The move comes as the citywide CHA resident leaders’ organization has called for a moratorium on demolition and for rehabbing unoccupied units at Altgeld and at other remaining traditional developments.

It comes as the need for low-income housing continues to grow, while CHA public housing production has slowed dramatically, and the city produces a handful of low-income units annually under its affordable housing plan.

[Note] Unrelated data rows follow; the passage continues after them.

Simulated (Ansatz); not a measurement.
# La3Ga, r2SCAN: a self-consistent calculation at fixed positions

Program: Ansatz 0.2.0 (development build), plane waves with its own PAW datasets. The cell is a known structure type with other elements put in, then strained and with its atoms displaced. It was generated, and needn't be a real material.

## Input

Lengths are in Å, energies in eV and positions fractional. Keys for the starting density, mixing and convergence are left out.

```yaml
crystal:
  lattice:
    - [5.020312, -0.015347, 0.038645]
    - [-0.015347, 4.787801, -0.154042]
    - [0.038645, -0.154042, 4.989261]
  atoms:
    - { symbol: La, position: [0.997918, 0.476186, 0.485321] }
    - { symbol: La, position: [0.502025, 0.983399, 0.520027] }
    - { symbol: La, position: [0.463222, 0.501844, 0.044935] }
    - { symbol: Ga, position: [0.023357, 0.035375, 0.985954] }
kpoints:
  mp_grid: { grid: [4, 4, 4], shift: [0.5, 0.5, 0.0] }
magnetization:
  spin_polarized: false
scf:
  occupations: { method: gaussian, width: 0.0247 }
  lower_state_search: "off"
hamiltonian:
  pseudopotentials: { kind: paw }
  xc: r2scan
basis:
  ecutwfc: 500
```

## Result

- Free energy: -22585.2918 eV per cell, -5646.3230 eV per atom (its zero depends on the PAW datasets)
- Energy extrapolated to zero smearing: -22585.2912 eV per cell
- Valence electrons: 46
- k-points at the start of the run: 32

And it comes as housing activists who’ve exposed CHA’s receipt of HUD operating funds for unoccupied housing units are revealing a new no-strings funding stream from HUD – capital subsidies which continue for years for units that have been demolished.

Plan first, talk later

On Tuesday, the CHA board approved the annual plan under HUD’s Moving To Work program [2].  According to the plan: “After reassessing future developments needs at [Altgeld Gardens and Murray Homes], CHA has determined that it will undertake planning for the demolition of the remaining 648 non-rehabilitated unoccupied units.”

CHA has budgeted $7.3 million for “planning for demolition” at Altgeld, according to the document.  Rehab of 1,300 units at the Far South Side development was completed in 2010.

Last week People for Community Recovery [3], an organization of Altgeld residents, received assurance from CHA chief Charles Woodyard that no demolition would occur prior to a community planning process, scheduled to kick off with a town hall meeting next month.  Woodyard responded after the group handed Mayor Emanuel a letter asking him to intervene to save Altgeld’s housing, said Cheryl Johnson, executive director of PCR.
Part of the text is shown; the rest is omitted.